Hi, I have an XML-like (but not proper XML) feed that I need to parse.
A sample is below, and I need to parse out each field.
Each field will not necessarily be in each event, so I need a method that will find it, without depending upon a previous field or the location within the event itself.
Can anyone help?
Apr 22 19:54:29 184.108.40.206 <STONEGATE_LOG><TIMESTAMP>2019-04-22 15:54:28</TIMESTAMP><LOGID>9999999</LOGID><NODEID>220.127.116.11</NODEID><FACILITY>Packet Filtering</FACILITY><TYPE>Notification</TYPE><EVENT>New connection</EVENT><ACTION>Allow</ACTION><SRC>18.104.22.168</SRC><DST>X.X.X.X</DST><SERVICE>HTTP</SERVICE><PROTOCOL>2</PROTOCOL><SPORT>12345</SPORT><DPORT>99</DPORT><RULEID>60732.1</RULEID><SRCIF>5</SRCIF><COMPID>some text here</COMPID><RECEPTIONTIME>2019-04-22 15:54:29</RECEPTIONTIME><SENDERTYPE>Firewall</SENDERTYPE><SITUATION>Connection_Allowed</SITUATION><EVENTID>99999999999</EVENTID></STONEGATE_LOG>
To extract XML data at search time, you can use below config on Search Head.
[yourSourcetype] REPORT-test = xmlkv_alt
[xmlkv_alt] FORMAT = $1::$2 REGEX = <([^>]*)>([^<]*)<\/\1>
EDIT: Please find regex extraction with sample data on https://regex101.com/r/tJVD20/1
Thanks. I see them appearing on the regex site, but they don't appear as fields on the SH when I try that - are there additional steps requried?

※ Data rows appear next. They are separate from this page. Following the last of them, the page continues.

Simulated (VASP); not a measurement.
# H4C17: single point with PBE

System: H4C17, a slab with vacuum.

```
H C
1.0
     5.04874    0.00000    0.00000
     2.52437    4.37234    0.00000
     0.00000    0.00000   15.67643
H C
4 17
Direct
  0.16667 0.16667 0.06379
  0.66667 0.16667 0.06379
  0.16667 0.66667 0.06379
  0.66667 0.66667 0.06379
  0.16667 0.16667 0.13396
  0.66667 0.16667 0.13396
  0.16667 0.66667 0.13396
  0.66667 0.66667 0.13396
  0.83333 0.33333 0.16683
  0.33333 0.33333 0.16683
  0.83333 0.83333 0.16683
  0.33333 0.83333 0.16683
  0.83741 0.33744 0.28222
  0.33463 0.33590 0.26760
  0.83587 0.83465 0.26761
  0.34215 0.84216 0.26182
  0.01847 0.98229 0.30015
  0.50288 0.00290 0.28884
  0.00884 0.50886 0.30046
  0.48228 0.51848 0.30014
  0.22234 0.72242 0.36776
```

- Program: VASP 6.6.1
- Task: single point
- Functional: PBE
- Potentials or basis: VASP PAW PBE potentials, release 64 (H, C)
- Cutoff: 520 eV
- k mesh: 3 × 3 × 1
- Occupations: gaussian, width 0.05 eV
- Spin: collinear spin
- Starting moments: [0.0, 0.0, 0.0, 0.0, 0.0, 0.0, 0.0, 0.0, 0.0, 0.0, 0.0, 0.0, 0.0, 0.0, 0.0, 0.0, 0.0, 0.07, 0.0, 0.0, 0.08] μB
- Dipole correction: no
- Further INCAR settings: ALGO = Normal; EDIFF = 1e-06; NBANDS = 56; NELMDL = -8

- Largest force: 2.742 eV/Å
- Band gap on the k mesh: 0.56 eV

Interesting, so the xml doesn't have to be well-formed, as the sample above isn't well-formed.
Amazing, because back-then, a similar solution for json was a big hit here - How can we extract a json document within an event?
We ended up with -
REPORT-extract = json_embedded [json_embedded] REGEX = "(\w+)"."(\S+?)" FORMAT = $1::$2
All these answers are missing this setting in transforms.conf:
MV_ADD = true
So the full stanza is:
[YourNameHere] REGEX = <([^\/][^>]+)>(.*?)<\/[^>]+> FORMAT = $1::$2 MV_ADD = true
This will not work because
REPEAT_MATCH is only valid for Indexed-time field extraction and solution which I have provided is for search time extraction.